The Organization of the Petroleum Exporting Countries (OPEC), Russia and allies, together called OPEC+, are due to meet on Wednesday at 1500 GMT to decide whether to stick to a plan to add 400,000 barrels per day (bpd) each month through December.
OPEC+ expects the market to be in deficit at last until the end of 2021, OPEC+ sources said.
"This should provide comfort to the group that they can proceed with their planned monthly 400,000 bpd increase in production," ANZ Research analysts said in a note.
OPEC+ sources told Reuters the meeting is likely to roll over existing policies despite pressure from the United States to boost supply further.
U.S. West Texas Intermediate (WTI) crude futures inched up 7 cents, or 0.1%, to $68.57 a barrel at 0125 GMT, after falling 1% on Tuesday on expectations oil demand would drop as six refineries in Louisiana were shut after Hurricane Ida hit.
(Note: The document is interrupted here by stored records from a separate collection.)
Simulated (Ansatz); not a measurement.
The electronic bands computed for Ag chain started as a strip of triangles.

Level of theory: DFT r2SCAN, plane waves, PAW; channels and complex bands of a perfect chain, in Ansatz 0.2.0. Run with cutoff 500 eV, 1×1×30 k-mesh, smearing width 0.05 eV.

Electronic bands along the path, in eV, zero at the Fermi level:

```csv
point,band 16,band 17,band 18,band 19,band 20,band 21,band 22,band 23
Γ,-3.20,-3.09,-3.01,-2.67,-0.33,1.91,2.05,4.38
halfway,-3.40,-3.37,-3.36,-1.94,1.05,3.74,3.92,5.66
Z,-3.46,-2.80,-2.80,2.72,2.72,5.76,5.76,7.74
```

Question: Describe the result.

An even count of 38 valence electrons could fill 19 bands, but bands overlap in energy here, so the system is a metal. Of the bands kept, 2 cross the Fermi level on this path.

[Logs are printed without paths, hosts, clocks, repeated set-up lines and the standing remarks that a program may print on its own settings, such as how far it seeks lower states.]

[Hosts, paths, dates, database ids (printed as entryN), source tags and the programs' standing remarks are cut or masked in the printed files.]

Brent crude futures were up 5 cents at $71.70 a barrel, after losing 42 cents on Tuesday.
A total of 2.3 million bpd of refining capacity, or 13% of U.S. capacity, was shut in Louisiana due to Hurricane Ida, the U.S. Department of Energy estimated. At the same time, about 94% of oil and natural gas production remained suspended in the U.S. side of the Gulf of Mexico.